To me, nothing is as captivating as a movie. When good acting meets great storytelling and those things collide with beautiful cinematography, almost nothing is more entertaining. I recently watched the movie Braveheart. While maintaining a simple plot this movie draws the audience into the thirst for freedom of Scotland .
Freedom is often talked about in the United States, because freedom is supposed to be something that sets us apart. In this movie the Scottish people long for their freedom from the tyrannical reign of the English. However, the freedom in both of these examples is so very different than the freedom that Jesus talks about in John chapter 8.
In Georgia a common topic of discussion were the practicalities of living in the freedom that Jesus Christ offers through his death and resurrection. Jesus says in John 8:31 and the following verses that “if you abide in my word, you are truly my disciples, and you will know the truth, and the truth will set you free.” These are the steps to freedom, true freedom.
Paul explains further in Romans chapter 6 that “we were buried therefore with him by baptism into death, in order that, just as Christ was raised from the dead by the Glory of the Father, we too might walk in the newness of life.” The purpose of freedom is so that we that we must no longer be bound by our sin, slaves to it, as instruments for unrighteousness. The wage for our sin, which we were formerly bound to, is death and Jesus paid for that so that we might taste true freedom.

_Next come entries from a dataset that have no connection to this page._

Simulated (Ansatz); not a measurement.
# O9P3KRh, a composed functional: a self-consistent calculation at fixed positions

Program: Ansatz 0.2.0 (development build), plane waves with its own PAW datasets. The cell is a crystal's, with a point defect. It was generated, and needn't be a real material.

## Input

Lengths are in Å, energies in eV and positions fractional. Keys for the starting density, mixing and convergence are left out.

However, the good news continues. Unlike William Wallace in Braveheart we do not just seek after freedom for freedoms sake. Rather true freedom through the blood of Jesus Christ brings the true Gift of God. This gift is eternal life. What is eternal life you may ask? Is it to live forever with God? Yes. But it is also that we may know the only true God and his son whom he sent (John 17).
In Georgia this semester I learned that the greatest gift I could have ever received is the opportunity to be reconciled with my heavenly Father into a relationship with him. However, the beauty of this relationship is that it is not a one time interaction, rather it is a lifetime of “seeking first the kingdom of God and his righteousness” so that I might know him more intimately.
In Braveheart, near the end, William Wallace says something very thought provoking. He says, “every man dies, but not every man truly lives.” The Lord has revealed to me what it means to truly live, what it means to have eternal life, and what it means to not live under the law but under the grace of the Father.